Aliadiere on Loan, Bolton Preview (26th August 2005)

It's beginning to look like we've given up hope of signing a top striker before the transfer deadline next week. Pardew has brought in Jeremie Aliadiere on loan from the Arsenal, but I can't figure out if he is going to be a regular player or just as cover for our existing forwards. He is a bright prospect, with plenty of pace, but hasn't had much chance to show his qualities at Highbury.

Bolton are at the Boleyn tomorrow, and I fancy this game will be a much tougher test than the two we've played so far. Fat Sam Allardyce has made them into a very difficult side to beat. I wouldn't like to say which way this will go, but I doubt there will be more than a goal in it either way. Good news from earlier in the week was that Konch's red card has been overturned, so he will be available to play.


Good Point at the Barcodes (but could it have been better?) (22nd August 2005)

Despite having Paul Konchesky controversially sent off early in the second half, West Ham held on to earn a goalless draw against a troubled Newcastle side. The Toon are having problems on and off the pitch at the moment, and following our win last week, there was confidence that we could do well. This was proved to be the case, as we were arguably the better side until the sending-off. Even after that we looked comfortable, and could have snatched a late winner. Although most people reckoned that Konch's red card was undeserved, I tend to side with the ref on this one. Konch launched his challenge with both feet off the ground, and the way the rules are interpreted by referees these days, this is simply asking for trouble - which he duly got. The rest of the Hammer's defence coped admirably with Newcastle's attack, with Ferdinand and Gabbidon looking very solid in the middle.

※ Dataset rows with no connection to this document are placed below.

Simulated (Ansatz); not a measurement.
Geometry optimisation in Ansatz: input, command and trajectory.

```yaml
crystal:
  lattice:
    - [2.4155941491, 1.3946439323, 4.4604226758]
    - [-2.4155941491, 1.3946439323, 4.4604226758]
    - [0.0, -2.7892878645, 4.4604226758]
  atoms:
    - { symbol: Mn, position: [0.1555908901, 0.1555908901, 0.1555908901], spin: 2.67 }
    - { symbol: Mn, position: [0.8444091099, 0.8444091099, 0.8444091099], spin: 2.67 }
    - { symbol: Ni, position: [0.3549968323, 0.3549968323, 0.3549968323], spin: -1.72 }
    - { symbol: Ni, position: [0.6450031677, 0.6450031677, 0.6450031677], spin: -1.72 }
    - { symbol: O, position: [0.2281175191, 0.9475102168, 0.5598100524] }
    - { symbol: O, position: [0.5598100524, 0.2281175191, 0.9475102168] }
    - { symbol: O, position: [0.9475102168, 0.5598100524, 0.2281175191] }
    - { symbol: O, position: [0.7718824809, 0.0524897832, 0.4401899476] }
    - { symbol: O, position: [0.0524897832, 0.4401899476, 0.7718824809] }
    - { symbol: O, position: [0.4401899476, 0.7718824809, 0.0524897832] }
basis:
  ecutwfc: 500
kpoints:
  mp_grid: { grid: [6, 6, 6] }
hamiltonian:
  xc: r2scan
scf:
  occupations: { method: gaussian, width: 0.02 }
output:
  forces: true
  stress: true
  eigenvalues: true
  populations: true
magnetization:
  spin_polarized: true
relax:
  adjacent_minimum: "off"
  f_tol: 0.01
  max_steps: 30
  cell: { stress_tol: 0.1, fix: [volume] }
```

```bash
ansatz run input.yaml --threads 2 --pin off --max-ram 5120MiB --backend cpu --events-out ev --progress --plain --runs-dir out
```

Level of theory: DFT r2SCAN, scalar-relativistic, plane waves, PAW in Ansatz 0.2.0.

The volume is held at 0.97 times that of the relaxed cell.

Take Over Bid To Happen? (19th August 2005)

Speculation is rife that a take over bid for West Ham is being mounted by a middle-east consortium. The bid is said to consist of £45m for the club, £30m debt repayment, £30m cash flow coverage, and £100m for new player. On the face of it, this is exciting news. I'm concerned though by the nature of the consortium, and what they intend to do with us. While I have no doubt that they want success for us, I have a horrible feeling that they could rip the heart and soul out of the club. I would hate to see us become a "franchise" type club, with new fans who are only in it for any glory that may come our way. Real West Ham fans have been brought up on the odd bit of success and a lot of failure, any reward we get is well earned and therefore very much appreciated.


A Great Opener (15th August 2005)

What a cracking opening match for West Ham as we beat Blackburn 3-1 to get the season off to a flyer. After a slow opening 20 minutes, during which we conceded a sloppy goal from a corner, the team bounced back to produce a heartening and exciting performance to deservedly take the points. The new boys Gabbidon, Konchesky, Yossi and Carroll all had good starts to their West Ham careers. The second half performance gave much cause for optimism with a combination of pace and power ripping Rovers to pieces. The only downers really were our inability to defend well at set pieces, and Harewood squandering some decent chances. On the other hand, Marlon's pace and strength gave problems throughout to Rovers' defenders, who simply failed to cope with him.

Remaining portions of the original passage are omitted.